7/10
Rome in the future: loads of motorbikes and mopeds
9 June 2014
Fulci gathers an ensemble cast and almost but not quite gives us yet another Italian post-apocalypse style movie. Is this one post-apocalypse? If so, they missed all those Roman landmarks.

This time round, we've got some guy from Dallas, Al Cliver (The Devil Hunter, House of Clocks), Fred Williamson (Black Cobra 1, Black Cobra 2, Black Cobra 3), Claudio Cassenelli (Flavia the Heritic, Hands of Steel, sporting a very strange haircut), Donald OBrien (Mannaja, Emmanual and the Last Cannibals) and Al Yamanouchi (House of Lost Souls, Endgame). George Eastman? He's not here man! Still, with a cast like that you'd think you'd be in for something totally awesome, right? Well, it starts off pretty well, with our Hero (Dallas guy) being a big TV star in some show called Killbike. The thing is, Claudio is an exec for some rival show and wants to up the stakes by having gladiators go toe to toe, to the death, but needs Dallas guy as he draws the big ratings. Three guys turn up and murder our Hero's wife, leading him to kill them in revenge (or does he?). Voila – instant convicted killer TV show type thing. Roll on the carnage! This is where the film stumbles a bit. Instead of Big Fred driving about on a bike chopping heads off people, we get our Hero trying to escape the prison, fighting other prisoners, going up against the guards, and both him and one of the TV exec girls tyring to find out who killed those guys who killed his wife. Plus, an awful lot of strobe effects. And I mean loads.

You do get to the action eventually though, and although you'd be expecting blood and gore from Fulci, he's kind of restrained here. There are severed heads flying about the place but The Beyond this is not.

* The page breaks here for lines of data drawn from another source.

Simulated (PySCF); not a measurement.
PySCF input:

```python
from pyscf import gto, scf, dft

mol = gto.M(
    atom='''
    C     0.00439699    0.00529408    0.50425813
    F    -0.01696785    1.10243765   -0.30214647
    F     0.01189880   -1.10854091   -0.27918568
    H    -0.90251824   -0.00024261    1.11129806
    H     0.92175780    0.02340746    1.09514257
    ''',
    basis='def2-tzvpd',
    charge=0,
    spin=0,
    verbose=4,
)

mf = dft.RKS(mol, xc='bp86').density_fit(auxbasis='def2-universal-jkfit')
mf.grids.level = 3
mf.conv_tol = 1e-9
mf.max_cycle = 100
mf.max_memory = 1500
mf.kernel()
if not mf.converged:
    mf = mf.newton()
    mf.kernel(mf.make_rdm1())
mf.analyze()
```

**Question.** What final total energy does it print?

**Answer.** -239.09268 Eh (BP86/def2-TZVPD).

Fulci also continues his headache inducing camera techniques he used in the far better Conquest, as, along with all the strobe effects, he has demented visual effects, lights fading on and off, lens flashes and the like. I did like the bikers driving through futuristic Rome and thought perhaps he was making some reference to that scene in Fellini's Roma? Anytthing's possible in Italian cinema.

So, New Gladiators is, as they say, not one of Fulci's best. It's not bad, but compared to the sci-fi Joe D'Amato and Enzo Castellari were throwing at us at the same time, it's second tier stuff.

Forgot to mention: Al Cliver is dubbed by Nick Alexander, for a change.